Edwin Tappan Adney was an artist, a writer, a photographer and the man credited with saving the art of birchbark canoe construction. He built more than 100 models of different types, which are now housed at the Mariners' Museum in Newport News, Virginia. Adney also authored a book, The Klondike Stampede about the Klondike Gold Rush.
In 1887 Adney visited Sharp's family in Woodstock. During this visit he met Peter Joseph, a Malecite canoe builder living in the area. This meeting would have a profound impact on Adney's life. He began drawing bark canoes and, under Jo's tutelage, built his first model. In 1890, based on his time with Jo, Adney published a description of canoe building in Harper's Young People Supplement.

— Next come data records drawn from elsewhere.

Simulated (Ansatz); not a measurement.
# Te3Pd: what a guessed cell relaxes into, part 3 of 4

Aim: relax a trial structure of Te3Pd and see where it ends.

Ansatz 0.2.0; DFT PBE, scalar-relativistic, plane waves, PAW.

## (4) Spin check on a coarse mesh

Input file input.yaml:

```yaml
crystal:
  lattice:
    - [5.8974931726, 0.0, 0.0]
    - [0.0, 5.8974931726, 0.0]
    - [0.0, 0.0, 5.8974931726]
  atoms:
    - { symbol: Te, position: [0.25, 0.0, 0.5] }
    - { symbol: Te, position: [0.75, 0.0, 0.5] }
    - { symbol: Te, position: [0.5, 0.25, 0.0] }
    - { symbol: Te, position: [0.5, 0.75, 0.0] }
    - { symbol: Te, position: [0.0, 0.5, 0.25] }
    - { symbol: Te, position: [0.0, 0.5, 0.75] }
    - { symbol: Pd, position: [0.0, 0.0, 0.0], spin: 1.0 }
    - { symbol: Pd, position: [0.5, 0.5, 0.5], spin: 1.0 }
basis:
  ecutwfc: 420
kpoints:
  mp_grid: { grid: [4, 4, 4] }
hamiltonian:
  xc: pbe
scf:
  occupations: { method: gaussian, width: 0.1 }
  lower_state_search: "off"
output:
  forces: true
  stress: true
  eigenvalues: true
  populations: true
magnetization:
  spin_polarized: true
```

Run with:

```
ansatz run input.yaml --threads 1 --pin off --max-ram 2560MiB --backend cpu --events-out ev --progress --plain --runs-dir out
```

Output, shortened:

Between 1897 and 1900 Adney traveled in Canada and Alaska as a correspondent covering the Klondike and Cape Nome gold rushes. His work appeared in a variety of publications-Harper's Weekly, The London Chronicle, and Collier's Weekly. He also published a book based on these experiences, The Klondike Stampede. During these travels he continued to develop his interest in native cultures.
From 1902 to 1916 Adney-then married to Minne Bell Sharp and having had a son, Francis Glenn-moved between New York City and Woodstock working at various jobs in a struggle to make ends meet. With the onset of World War I, Adney joined the Canadian Expeditionary Force where he served as a lieutenant in the Royal Canadian Engineers and became a Canadian citizen. During his service he designed and built models for training in trench warfare.
Following the war Adney moved to Montreal where he supported himself as a commercial artist, specializing in heraldry. There his interest in canoe history and design flourished. Adney dedicated himself to researching and writing on canoes and Native American culture. In the 1920's he began seeking a publisher for a book on bark canoes. Unsuccessful in his intention to publish, he continued his research, writing, and model-building. In 1928 Adney, amidst financial hardship, placed his model canoe collection at McGill University's Strathcona Ethnological Museum and arranged for a loan using the collection as collateral.
In 1933 Adney left Montreal for Woodstock to care for his wife who was in poor health. While there he remained focused on his work and continued to search for a publisher. In 1937 his wife passed away leaving Adney alone and destitute. Two years later the Strathcona Ethnological Museum took possession of his models because he had defaulted on his loan.
In 1940 The Mariners' Museum acquired Adney's model canoe collection from McGill University by paying off Adney's loan with accumulated interest. This exchange was facilitated by Fred Hill, an agent of The Mariners' Museum and an ardent admirer of Adney's work. Additionally The Mariners' Museum pledged to pay Adney a monthly stipend of $100 to complete his book. Adney died on October 10, 1950, never having completed his book.